Post # 1
So, our invites are due here in a couple of days, so we’re working on gathering up the addresses, etc. for final review. I have a question – do you invite your co-workers?
I work in a very small office – about 10 people. One of my co-workers and I have become out of work friends, not super close, but enough that we go out to dinner with the SOs, shopping, etc. So I’ll definitely invite her. But what about the other co-workers and the two co-owners? Some I don’t talk to much, there’s one my friend and I go out to lunch with often. Another and I were close back when we were the only two employees, but really aren’t now.
I’ve worked with this company since 2003, so I’ve known the people for many years. I’m not sure what to do. Fiance isn’t inviting any of his co-workers, since he’s leaving his position at the end of the semester, which is before the wedding.
Our wedding is also about 2 hours north of where we live and work, so I’m not sure if I should invite them due to that, too…
Anyone in a similiar situation? Thoughts?
Post # 3
I’m not in a similar situation. I’m not inviting anyone from work. I’d only invite someone from work if I was friends with them outside of work, like the friend you mentioned that you hang out with.

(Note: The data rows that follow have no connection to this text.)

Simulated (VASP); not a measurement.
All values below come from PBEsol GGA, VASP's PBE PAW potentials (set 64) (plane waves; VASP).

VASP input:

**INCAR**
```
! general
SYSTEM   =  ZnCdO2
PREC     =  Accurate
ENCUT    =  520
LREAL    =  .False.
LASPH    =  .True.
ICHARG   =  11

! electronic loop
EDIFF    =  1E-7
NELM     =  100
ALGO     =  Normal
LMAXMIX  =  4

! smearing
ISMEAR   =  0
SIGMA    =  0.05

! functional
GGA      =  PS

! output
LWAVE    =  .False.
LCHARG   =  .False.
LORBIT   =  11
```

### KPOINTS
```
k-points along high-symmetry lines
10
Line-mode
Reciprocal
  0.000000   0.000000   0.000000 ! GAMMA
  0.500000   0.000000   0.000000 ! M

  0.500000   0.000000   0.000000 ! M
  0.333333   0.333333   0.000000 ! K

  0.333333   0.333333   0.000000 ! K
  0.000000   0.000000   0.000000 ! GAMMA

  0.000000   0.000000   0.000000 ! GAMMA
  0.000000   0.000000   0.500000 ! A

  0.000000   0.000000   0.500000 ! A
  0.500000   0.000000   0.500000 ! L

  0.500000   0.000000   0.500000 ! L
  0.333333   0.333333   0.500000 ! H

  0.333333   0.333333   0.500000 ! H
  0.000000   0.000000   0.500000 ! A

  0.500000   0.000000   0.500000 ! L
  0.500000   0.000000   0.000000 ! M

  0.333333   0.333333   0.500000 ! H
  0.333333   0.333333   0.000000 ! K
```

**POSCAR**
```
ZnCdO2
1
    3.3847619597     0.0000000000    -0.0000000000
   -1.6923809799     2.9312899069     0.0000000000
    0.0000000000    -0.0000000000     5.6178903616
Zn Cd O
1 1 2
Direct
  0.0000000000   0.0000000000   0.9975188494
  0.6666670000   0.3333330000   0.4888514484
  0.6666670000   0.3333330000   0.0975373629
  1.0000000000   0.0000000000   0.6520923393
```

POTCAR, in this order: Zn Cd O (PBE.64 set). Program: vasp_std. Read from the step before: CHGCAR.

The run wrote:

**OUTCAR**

But if you have the funds and if you would enjoy having them all at your wedding, it can’t hurt to invite them. They’re not obligated to come just because you invite them, so I wouldn’t worry about the fact that they would have to travel.
Post # 4
well luckily i quit my job a couple of months ago, so i don’t have to worry about that. however, my Fiance works alongside a lot of other people and he is super social, so we were worried about what to do there. we decided to only invite the ones he is closest to which ended up being about 5 and he advised them to keep it on the DL because he was not inviting people besides them from work. it has worked out well, no one has harassed him about it even if they are mad 🙂
Post # 5
I say if you have the means to invite them, then do it! I’m not inviting anyone from work because I do not like any of them lol. But if I worked in a smaller office with people that I got along with, I think I would 🙂
Post # 6
I am planning to invite a few coworkers I socialize with outside of work. The others who I don’t share my personal life with I don’t feel obligated to invite. I just work with them they aren’t part of my life.
Post # 7
Do you think the co-workers would be offended? If so, I’d invite them. If they’d be understanding that weddings are expensive and you’re not close friends then I think it’s okay not to invite them. I am inviting my office mates and boss; Fiance is inviting most of his colleagues, but not the ones he hardly talks to.
Post # 8
I am in a similar situation, but I’m a teacher so I have about 50 co-workers! My mom got me a few etiquette books when I first got engaged. In this book, it said if you work in a small office, then you should invite everyone you work with even if you don’t expect them to come. It’s a very difficult situation because I’m sure you don’t want to offend anyone you work with. I am one of 5 reading teachers in my building, so I have decided to only invite the other reading teachers and my principal. I would suggest sending an invitation to all of them just so no one gets their feelings hurt.
Post # 9
That would be a significant addition to a guest list because you’d have to invite their significant others as well if they’re married. The way I did it was I invited no one but my very closest friend at work…who is more of a friend than a coworker. Everyone understood. The problem is when you start to invite more than 1-2 obvious choices…especially in a small company, I’m assuming people would feel left out.
Post # 10
I just chose a couple of people that I am closest with, it isn’t realistic to invite 40+ people and their spouses from work.
Post # 11
I have been working in the same branch for nearly 5 years. Over time, a lot of people have come and gone, but many have been my co-workers the entire time. There are new employees with whom I have become friends with very recently, and longer-tenured employees with whom I am only colleagues. I was very unsure as to how I could pick and choose politely and secretly.
Solution: I didn’t immediately send save the dates to any of my co-workers. There is one with whom I am the closest, and she recently transferred branches. The minute she moved, I sent her a save-the-date. A newer employee and I recently became friend-friends – I sent her one too. I will send the other 4 over the next 3-4 weeks. I figure since the bulk of my co-workers are NOT invited, they won’t feel left out, and we are trickling the save the dates so there isn’t a big to-do about them.
Post # 12
My other concern about inviting office people is that it will turn into an office party. I am having a small wedding and inviting coworkers, and they bring a guest, they could out number my family and friends. I try to limit my talk about wedding planning at work as not to build expections.
Post # 13
I work in a very small office too and I had a lot of trouble trying to figure out this question. The whole office is myself, two full-time guys, my boss, and a part-time lady. I felt obligated to invite my coworkers (mostly because they have been listening to wedding venting for a year now) and my mom was insisting that I invite my boss. So I just decided to go for it and now I am happy that I did. I handed out invites last Friday and they all seemed genuinely happy to have been included.